Except, something fishy is afoot.

With the death of Swan er Hong’s grandmother Alex, she becomes inducted into a loose conspiracy investigating the qubes (quantum computer cubes). Swan’s new associates, including Wahram and Genette, were working with Alex to determine whether some qubes might have self-awareness and an agenda of their own. They are not just paranoid—suspicious incidents have been cropping up for the past few years that seem to point to this conclusion. Their investigations continue, in secrecy, and as Swan becomes drawn deeper into the fold, her experiences during her travels begin to change her, perhaps for the better.

That’s a loose plot summary, but the plot to 2312 is as incidental as it can be. It’s really just an excuse for Robinson to tour the solar system, from Mercury all the way to Pluto. And I can see why: he has done an impressive job building this twenty-fourth century civilization, and he does nearly as impressive a job at telling us about it. Sure, there’s some clunky exposition—but I actually rather liked the “extract” chapters that interrupt the various character-driven chapters. It’s neat to see how Robinson depicts the confluence of different technological breakthroughs and social revolutions and describes the changes that these wrought.

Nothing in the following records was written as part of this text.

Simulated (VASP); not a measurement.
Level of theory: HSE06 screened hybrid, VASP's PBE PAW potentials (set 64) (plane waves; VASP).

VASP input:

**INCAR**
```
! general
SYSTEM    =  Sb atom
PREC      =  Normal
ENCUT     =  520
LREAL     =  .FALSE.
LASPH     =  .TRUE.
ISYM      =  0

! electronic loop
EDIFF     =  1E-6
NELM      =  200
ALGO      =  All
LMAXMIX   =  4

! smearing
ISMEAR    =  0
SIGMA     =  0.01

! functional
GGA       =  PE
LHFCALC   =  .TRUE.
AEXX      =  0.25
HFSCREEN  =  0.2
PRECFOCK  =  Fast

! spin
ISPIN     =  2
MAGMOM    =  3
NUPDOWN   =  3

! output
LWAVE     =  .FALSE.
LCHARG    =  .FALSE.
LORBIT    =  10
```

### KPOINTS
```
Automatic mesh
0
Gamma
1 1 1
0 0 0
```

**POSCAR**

It’s not science fiction’s job or purpose to predict the future, but one thing science fiction can do is offer us possible futures. To me, 2312 is a very believable picture of what the future could be like. If we developed better AI, if we had the right pressures and luck to develop slightly better space travel, if we started spreading into the solar system. Right now, even crewed expeditions to Mars remain mostly a pipe dream. But the way Robinson explains it makes it all seem not just possible but likely. His gentle, uncomplicated explanations combining physics and politics and psychology somehow leave you with the impression that this could all happen in three hundred years.

Robinson provides us with an impressive scope in his setting. It’s almost to the point of giving us too much, of overloading us with the variables involved to the point where the book has become a cacophonous calculation. Great science fiction often relies on simplicity, or at the very least a reductive type of complexity that allows the book to assume a still beautiful and coherent nature. 2312 is a complex, interwoven exploration of how humanity would change after three hundred years of crisis and colonization. Whereas other writers might focus on one or two “Big Ideas” in order to put them under the microscope and examine their consequences, Robinson remains with a bigger-picture approach.

This holistic view works well, because it avoids any kind of tunnel vision that can mar otherwise interesting stories. It’s all well and good to write a book about cloning. But there is never just one technological breakthrough; it’s never just cloning but cloning and AI, or cloning and brain augmentation, or cloning and instant soufflé making. However, this holistic view can also quickly become decoherent, much like the superposition in a quantum computer. It’s hard for the reader to become invested in the characters.

This was my problem with 2312 as a story. Swan is not a very likable protagonist, in my opinion; she is somewhat inscrutable and unknowable. We don’t get a very good sense of her life: despite being over a century old, everyone still refers to her as a “girl”, and despite being the revered designer of several spacefaring terraria, people still seem to look down on her as immature. Though she changes as the story progresses, I never quite feel comfortable around her.

Similarly, the plot moves in fits and jerks, and sometimes it moves without seeming to move at all. There is an extensive section where Swan and Wahram are trapped beneath the surface of Mercury, forced to make a lengthy walk along service tunnels in order to reach safety. It is arguably a moment of intense character development for them, but all the while my inner critic was just screaming, “Get back to the killer quantum computers already!”

The trouble with 2312 is that it draws from two somewhat divergent approaches to pacing. On one hand, it reminds me of Samuel R. Delany’s bigger-picture work, like Triton (a book which, incidentally, deals with a lot of the same themes and issues but to better effect). On the other hand, the underlying mystery and conflicts are more suggestive of a thriller, in the vein of Richard K. Morgan’s Altered Carbon. I desperately love both approaches, but I’m not as fond of slamming them together in the way Robinson has done here.

There’s no doubt in my mind that 2312 is deserving of an award like the Hugo. I’m not at all surprised it won the Nebula. It has the kind of gravitas I expect from an award-winner. Indeed, when I look at the other nominees in this category, I wonder which of them will be the biggest challenger. The rest don’t immediately signal how they approach the big ideas that drive the best science fiction—which is not to say that they are devoid of such reflection. With 2312, despite my complaints about its plot and story, it’s obvious that this is a measured, thoughtful work about humanity’s future. Robinson asks—at times playfully, at times plaintively—who do we want to be?